The writer states in a postscript, that though, according to order,
Drumlanrig’s tenants had been spared, “they were as cruel against us as
any others;” and he closes with the ominous intimation that he had applied
for five hundred men, with whom to march against Dumfries, “and lie in
that town and burn and spoil it; for the open receipt of her Majesty’s
rebels is there manifeste.”
Scrope, on being joined by a fresh body of soldiers, under the Earl of
Sussex, executed his mission mercilessly. The sweep of his vengeance took
in a wider field than was at first intended; but it fell always with
double force on the estates of Lords Maxwell and Herries, Murray of
Cockpool, and such other noblemen as were noted for their attachment to
Queen Mary. Dumfries suffered terribly: it had audaciously harboured “the
English Queen’s rebels;” and did it not deserve, on that account, to be
razed to its foundations? The English leaders thought the town merited no
forbearance, and they showed it none. Its desolated Castle, its flaming
houses, leaving but “the blackness of ashes” to mark where the populous
streets once stood, proved how well the marauders had done their work.

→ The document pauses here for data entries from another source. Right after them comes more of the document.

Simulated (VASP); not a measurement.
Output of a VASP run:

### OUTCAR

Similar evidences of their destructive expedition were visible in many
parts of the surrounding country: its results being summed up in the dry
formal report made by Scrope to the English Government, setting forth that
he had “took and cast doun the Castles of Carlaverock, Hoddam, Dumfries,
Tinwald [The old place of Tinwald, situated in what was formerly a part of
Lochar Moss, and a seat of a branch of the Maxwell family, seems to have
been well fitted for a place of defence. Till within a few years, part of
the old building remained. It is now (1834) entirely demolished, and the
materials have been removed. – Statistical Account, p. 44.], Cowhill
[Cowhill Tower, says Grose (vol. i., p. 146) stood upon an eminence
commanding a charming prospect of the Vale of Nith, from Friars’ Carse to
Dumfries: it had long been the seat of the Maxwells, cadets of the noble
family of Nithsdale. In the year 1570, the old castle being burned by the
English, this tower was built in 1579. Grose took a sketch of the second
tower, and a few weeks afterwards it was taken down by George Johnstone,
Esq. of Conheath, who had purchased it from the previous proprietor in
order that he might erect a stately mansion on its site.], and sundry
other gentlemen’s houses, dependers on the house of Maxwell, and, having
burnt the toun of Dumfries, returned with great spoil into England.” James
Douglas, fourth Earl of Morton, became Regent in 1572 [He was the second
son of Sir George Douglas of Pittendriech, younger brother of Archibald,
sixth Earl of Angus.]; and he having, with the aid of an English force,
reduced Queen Mary’s only remaining stronghold, Edinburgh Castle, the
civil war was brought to a close, and Dumfriesshire was for a season
relieved from the presence of a foreign enemy.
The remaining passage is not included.